So this morning I wrote: And also, last year on Christmas day I had to run 20 miles before snow blew through our area, so I figure ANYTHING that happens tomorrow will be a million times better than what I was doing last Christmas day. Yes, even driving 400 miles in a rental car without cruise control (oh the horror!) is better than running 20 miles on Christmas day.
That, my friends, is what we in the biz call foreshadowing. Although, is it technically called foreshadowing when you don’t know you’re foreshadowing unpleasant things to come? I guess that’s why I’m not really in the ‘biz.’ Foreshadowing (or whatever term you might use in its place) aside, what I did was open my big trap and shoot myself in the foot. Or, more accurately, in the tire, but we’ll get to that in a minute. The most valuable Christmas lesson I’ve ever learned is this: when you say “ANYTHING that happens tomorrow will be better than what I was doing last Christmas day”, it’s pretty much guaranteed that something worse will happen.
Caroline and I made it 25 miles into our 400 mile trip this morning when we stopped for coffee and discovered a flat tire….and a giant nail embedded in the flat tire.
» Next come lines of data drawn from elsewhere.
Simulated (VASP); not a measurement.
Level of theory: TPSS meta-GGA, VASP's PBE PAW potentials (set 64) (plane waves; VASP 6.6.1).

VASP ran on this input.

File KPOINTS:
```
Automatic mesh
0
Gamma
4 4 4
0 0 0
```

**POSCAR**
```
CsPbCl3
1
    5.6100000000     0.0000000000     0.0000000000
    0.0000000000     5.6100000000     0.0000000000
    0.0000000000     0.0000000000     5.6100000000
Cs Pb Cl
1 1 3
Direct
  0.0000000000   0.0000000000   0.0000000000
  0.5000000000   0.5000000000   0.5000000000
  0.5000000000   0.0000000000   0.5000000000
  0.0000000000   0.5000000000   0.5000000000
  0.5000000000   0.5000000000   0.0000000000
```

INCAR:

A flat tire. A giant nail puncture wound. In a rental car. On Christmas day. Twenty five miles from home. Three hundred and seventy five miles from Charlotte.
I called the car rental company (Enterprise) and they dispatched roadside assistance. Less than an hour later, some dude, who was as unhappy to be working on Christmas morning as I was to be stuck with a flat tire at a WaWa gas station in Stafford, Virginia on Christmas morning, swapped the flat tire for the stupid little donut tire in the trunk. The good news is that the car was driveable, but the bad news was that there was no possible way I could have driven a car with a donut tire 375 miles to reach our destination. And of course, acquiring a different rental car was out of the question because it’s Christmas. The Enterprise car rental places were/are closed, including the one at the nearest airport in Richmond.
So we drove home.
Because there really wasn’t much else I could do.
We’re trying again tomorrow.
We’ll swing by the Enterprise place as soon as it opens and with any luck we’ll get a new car (preferably one with cruise control and windows that lower with the press of a button and not the old fashioned way…I know I’m spoiled) and be on our way. A day late. And several dollars short. Because I booked two hotel rooms, one in Charlotte for tonight and one for our planned excursion to Asheville on Monday, via the ‘internet special rate’ which does not allow for cancellations. I’m sure I could contest the non-refund policy, but honestly, I just kind of want to forget this all happened. I’m feeling a bit discouraged by all of this and being persistent on the phone isn’t part of the wallowing-in-self-pity plan. I realize worse things could have happened, but still, to have our Christmas plans go so awry is kind of depressing.
Caroline, on the other hand, is nonplussed by the entire thing. In fact, I haven’t seen her since we got home, because she’s been out with her friends playing with all of their newly acquired Christmas loot.
I, on the other hand, just want to take a nap. I got up at 4:45 am this morning and all I have to show for it is dark circles under my eyes and a stupid donut tire on a stupid, dinky rental car.
I wish I had a more enchanted tale to tell you all. You know, something to make the yuletide gay, or whatever, but I’m at a loss. My sister isn’t happy we didn’t make it, either. Not because she misses us so terribly, but because we were her ticket to getting out of her boyfriend’s family’s very large and festive annual Christmas gathering. Our family is small and kind of lame and not really in to BIG family celebrations. Mostly because we’re all scattered about, but also because we’re kind of lame (sorry, family!) . But her boyfriend’s family is the opposite; they’re fans of big gatherings, complete with singing Christmas songs and playing games. Laura, Caroline and I planned to lay low and eat thai food. But, instead, I’m still in Virginia and Laura is at her boyfriend’s family gathering watching basketball and no doubt, having the time of her life.
In fact, I have proof she’s having a blast; she texted me a little while ago with this gem: I hate u. I have to wear a santa hat.
I hope they start singing the Twelve Days of Christmas soon!